Having said that air quality has improved, let us be clear: we must do more. There is no complacency in making a bald statement about the facts. We have to go further, for, as Disraeli also said:
“The health of the people is really the foundation upon which all their happiness” depends. It is right that high nitrogen dioxide levels exacerbate the impact of pre-existing health conditions, especially for elderly people and children, as my hon. Friend the Member for Tiverton and Honiton and others made clear; it is right that we protect those most affected by poor air quality. I am absolutely committed to that objective.
People know this already, but I am not afraid or ashamed to restate it: Government can be a force for good. I mentioned the Clean Air Acts, and in those terms Governments were a force for good and can continue to be so if we get the regulatory environment right. Air pollution has reduced, but we need to tackle it with a new vigour and determination. Road transport is at the heart of that, because it is the single biggest contributor to high local concentrations of nitrogen dioxide, and it is nitrogen dioxide that has featured large in the debate.
The Minister mentioned the reduction of pollution, but will he not accept that the aggregate reduction of pollution in Britain is linked to the demise of the coal mines and the exporting of our manufacturing base, as well as the financial disaster in 2008? If he focused his measurements on more recent years and urban environments, there has been a worrying escalation in the NOx and particulates that we are talking about. We should therefore support the scheme.
In recent years emissions have been a problem in particular areas—I acknowledge that clearly—and the Government are particularly keen to deal with the effects on those areas. The air quality plan will of course have a national footprint, as it is a national plan. The particularity I described was about Government setting out an appropriate and deliverable framework, and then working with localities to ensure that in the implementation of that framework all those local circumstances are put in place. That is the point that I was making about urban and rural areas and the different circumstances that apply there.
Clean air zones cover a designated area and involve a range of immediate local actions to support cities to grow while delivering sustained improvements in air quality and transition to a low-emission economy. Measures that could be implemented include the promotion of ultra-low emission vehicles; upgrading buses and taxis; promoting cycling schemes; and, in the worst cases, charging for the most polluting vehicles. In 2015 we named five cities, Birmingham, Leeds, Nottingham, Derby and Southampton, that are required to introduce a clean air zone. The Government are engaging with the relevant local authorities on the schemes’ detailed design.

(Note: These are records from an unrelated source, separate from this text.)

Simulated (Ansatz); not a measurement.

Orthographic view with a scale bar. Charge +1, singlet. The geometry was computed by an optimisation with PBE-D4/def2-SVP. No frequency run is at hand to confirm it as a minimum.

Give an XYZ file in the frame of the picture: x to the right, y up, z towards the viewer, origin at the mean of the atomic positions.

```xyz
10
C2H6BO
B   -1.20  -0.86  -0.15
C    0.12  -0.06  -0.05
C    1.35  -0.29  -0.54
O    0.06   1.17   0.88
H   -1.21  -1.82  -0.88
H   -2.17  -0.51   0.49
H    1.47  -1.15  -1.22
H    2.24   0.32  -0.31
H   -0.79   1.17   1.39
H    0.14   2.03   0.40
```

Clean air zones will support the transition to a low-emission economy, but the Government are considering how to mitigate the zones’ impacts on those worst affected. I am not in the business of disadvantaging those who are already disadvantaged and in exaggerating the circumstances of those who already face tough choices and have a struggle to make their way in the world. That is not we are about and would not be the kind of fair politics that I believe in and to which this Government are committed. A fairer Britain is one that takes account of such disadvantages and we will do so in the construction and delivery of this policy.
My hon. Friend the Member for Tiverton and Honiton suggested that a means-tested scrappage scheme could address some of those issues. He emphasised the fact that his scheme would be means-tested, and he did so with a fair amount of passion. Hegel said:
“Nothing great in the world has ever been accomplished without passion”,
and my hon. Friend has displayed that very passion today. Let me be clear: I note his points and I will ensure that they are considered as part of our consultation and as part of our work. I do not think you get much better than that typically in Westminster Hall.
It is absolutely right that the Government’s clean air zone policy recognises all the challenges that have been set out by various contributors to the debate and it tackles the problems of the most polluted places by acknowledging that low-cost transport is vital to people’s opportunities and wellbeing.
I am happy to give another straight answer to another straight question from the right hon. Gentleman. In February this year we awarded almost £3.7 million of funding to projects, including one in Gateshead to encourage cycling and to upgrade traffic management, and another in Nottingham to trial fuel cell technology and to encourage ultra-low emission vehicles in the local NHS. Alongside that, we are making significant investment in a range of green transport initiatives. Since 2011 the Government have invested more than £2 billion to increase the uptake of ultra-low emission vehicles and to support greener transport schemes, as well as pledging £290 million to support electric vehicles and low-emission buses and taxis in the 2016 autumn statement. More than that, just last week, £109 million of Government funding was awarded to 38 cutting-edge automotive research and development projects focused on greatly reduce automotive emissions and their footprint. Those are the facts.
My hon. Friend the Member for Tiverton and Honiton proposed to put ultra-low emission vehicles at the heart of a scrappage scheme. We are already investing a significant amount of money to support the ultra-low emission vehicle market, because we believe that the transition to a zero-emission economy is both inevitable and desirable. We want almost every car to be low-emission by 2050, as hon. Members know, because they have heard me say it before.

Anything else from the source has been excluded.